I have some history in parallel processing, mostly with Inmos, a British microelectronics company that built the Transputer, a ground-breaking microprocessor of the 1980s. I had been looking for an opportunity to work at the CHPC for a while, and took the chance when an opening arrived via the clug-work mailing list run by the Cape Town Linux Users Group.
What is the CHPC ?
Supercomputers these days consist of racks of identically-configured Blades with a fast network switch connecting them together. There is also a filesystem built upon many hard drives, providing redundancy and speed, accessible over the network.
There are two clusters at the CHPC - an IBM e1350 Cluster, iQudu, consisting of 160 compute nodes and 3 storage nodes connected to 94 Terabytes of storage. There is also a Sun Microsystems cluster with 288 blades with 8 cores each and 200 Terabytes of shared storage. This is an announcement of the commissioning of the Sun cluster, and here is a blog post from a Sun engineer. There is also an older IBM Blue Genecluster, built of PowerPC ASICs.
Both clusters run x86_64 Linux, so they appear very similar. There is a certain expectation that you provide your own environment to run your application - they provide development libraries and compilation tools.
The Sun cluster is the more recent, and the one I am using. It uses Lustre as a user filesystem. The nodes boot from Flash, and the core operating system lives in 8Gig flash.
It also has a read-only NFS mount for non-critical code - as some of the 8Gig Flash is used for logspace.
What is Marine Remote Sensing?
Earth observation satellites travel a polar orbit, with some synchronisation with the earth’s spin. I think it crosses the equator at the same time every day. We use, among others, data from the Envisat satellite. There have been some recent news stories here and here. The satellite images earth as it passes over, onto a linear array of sensors tailored for different frequency bands. All data is publicly available.

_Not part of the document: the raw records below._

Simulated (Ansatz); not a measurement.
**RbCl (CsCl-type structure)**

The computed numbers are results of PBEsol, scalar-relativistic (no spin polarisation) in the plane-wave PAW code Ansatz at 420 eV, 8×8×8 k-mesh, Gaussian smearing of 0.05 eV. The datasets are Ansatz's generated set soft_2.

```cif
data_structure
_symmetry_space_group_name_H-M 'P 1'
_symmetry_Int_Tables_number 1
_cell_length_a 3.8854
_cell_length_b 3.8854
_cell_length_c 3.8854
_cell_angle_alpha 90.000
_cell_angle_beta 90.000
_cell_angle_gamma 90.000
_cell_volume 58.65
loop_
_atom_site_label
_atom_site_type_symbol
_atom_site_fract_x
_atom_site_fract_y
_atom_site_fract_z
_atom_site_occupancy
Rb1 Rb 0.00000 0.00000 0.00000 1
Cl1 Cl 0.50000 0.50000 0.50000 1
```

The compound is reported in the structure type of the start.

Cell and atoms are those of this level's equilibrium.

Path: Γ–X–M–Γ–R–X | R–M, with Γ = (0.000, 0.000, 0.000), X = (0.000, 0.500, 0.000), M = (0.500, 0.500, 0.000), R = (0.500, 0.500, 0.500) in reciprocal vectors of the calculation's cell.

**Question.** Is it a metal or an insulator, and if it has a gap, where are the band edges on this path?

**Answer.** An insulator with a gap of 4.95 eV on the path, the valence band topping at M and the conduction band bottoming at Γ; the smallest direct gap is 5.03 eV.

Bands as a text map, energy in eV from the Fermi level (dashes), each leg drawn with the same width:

We can get the raw level 1 sensor data, in a dozen or so different spectral bands, or ESA will crunch a few helpful numbers that will indicate algal bloom, turbidity, sea surface temperature, vegetation etc. as in the first story linked above.
We currently use the ‘pre-chewed’ data (level 2), but MRSU would like to puta few years worth of southern ocean data through some new algorithms, hence the need for CHPC. A lot of the algorithms were written for northern waters, and the Benguela current has its own idiosyncrasies that might benefit from a fresh look.
This is correlated with field measurements - a research ship that goes to the areas of interest and samples the ocean for algae that produce the chlorophyll signature visible from space. That allows the level 2 data processing to more accurately reflect sea conditions.
Research at the CHPC
How do you program a supercomputer ?
The first thing to check is to see if your problem is easily divisible into a lot of self-contained chunks. Ours is - data for one day does not affect other days except in God’s scheme of things.
Then the issue comes to be how you divide, and how you instruct them each to run the same program over different data. One way is to have a lookup table keyed by the hostname of the blade computer. Another way would be to have a central allocator to farm out the work jobs to blades as they become free.
There are other more sophisticated means. Matlab has long been a favourite of the scientific community, and Matlab have a parallel licence that allows commonly used matrix math on large datasets to be distributed over the blades.
I have been using python, and its NumPy and SciPy modules. These are optimised for single processors by, for instance, having core routines for Linear Algebra and Fourier Transforms written in FORTRAN. SciPy has a huge toolbox - with sparse matrices, signal processing, information theory. Python also has the MPI interface- a standardised way across languages to distribute your code across a computer cluster.